Norway looks forward to new funds law
A new funds law is being welcomed as a way to make the domestic industry more efficient, and to open up export potential.
Changes to Norwegian funds law have been a long time coming. The current regulations stem from a law introduced in 1981
Finanstilsynet, the Financial Supervisory Authority of Norway, put together a working group to develop recommendations for the country’s Ministry of Finance.
These, in turn, are meant to serve as the basis for introducing new law. A vote at Stortinget, Norway’s Parliament, may take place as early as September, depending on how quickly the Ministry puts forward the legislation.
The working group was established in October 2009. Members were drawn from the Authority, the Ministry, and industry association Verdipapirfondenes Forening, the Norwegian Fund and Asset Management Association.
The group’s mandate was to drive the relevant changes necessary to reflect the latest EU Ucits Directive coming into effect on 1 July 2011; to make the Norwegian law simpler in its structure and links to other regulations, and consolidate the various prescriptive rules affecting the industry; and to ensure that investors receive relevant and timely information.
Other considerations included Norway’s membership of the European Economic Area (EEA) – which gives Norway access to EU markets, the AIFMD (Alternative Investment Fund Manager Directive) and PRIPs (Packaged Retail Investment Products).
The prime objective was to develop proposals for a new funds law with reference to the implementation of the latest Ucits Directive.
Foreign Ucits funds can market themselves in Norway by following regulatory notification procedures, but only Norwegian asset managers can establish new funds in Norway through statutory instruments.
The proposed changes would make it possible for foreign asset managers to establish local funds.
Finanstilsynet is looking to speed up the registration process, while the working group is proposing that funds marketing be allowed in English if directed at professional investors.
One of the main benefits for domestic manufacturers of the proposals is to make it easier to market their funds in other EEA markets.
Another change relates to making the industry more efficient by allowing mergers of funds, something existing Norwegian fund law prohibits.

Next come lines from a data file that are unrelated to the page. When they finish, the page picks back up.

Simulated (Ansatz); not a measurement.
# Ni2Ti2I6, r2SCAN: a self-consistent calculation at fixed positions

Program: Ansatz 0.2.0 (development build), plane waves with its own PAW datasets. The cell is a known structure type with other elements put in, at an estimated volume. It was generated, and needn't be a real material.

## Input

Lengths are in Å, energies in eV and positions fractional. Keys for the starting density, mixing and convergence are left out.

Allowing mergers builds on the Ucits objectives. In the case of Norway, however, the working group has gone further to propose that not only should Norwegian Ucits funds be allowed to merge, but also domestic non- Ucits funds. Any mergers would require the approval of Finanstilsynet.
The new law should also act as a catalyst to encourage certain product types such as fund of funds, and as the Ucits master-feeder structure. It will also become easier to offer more share classes.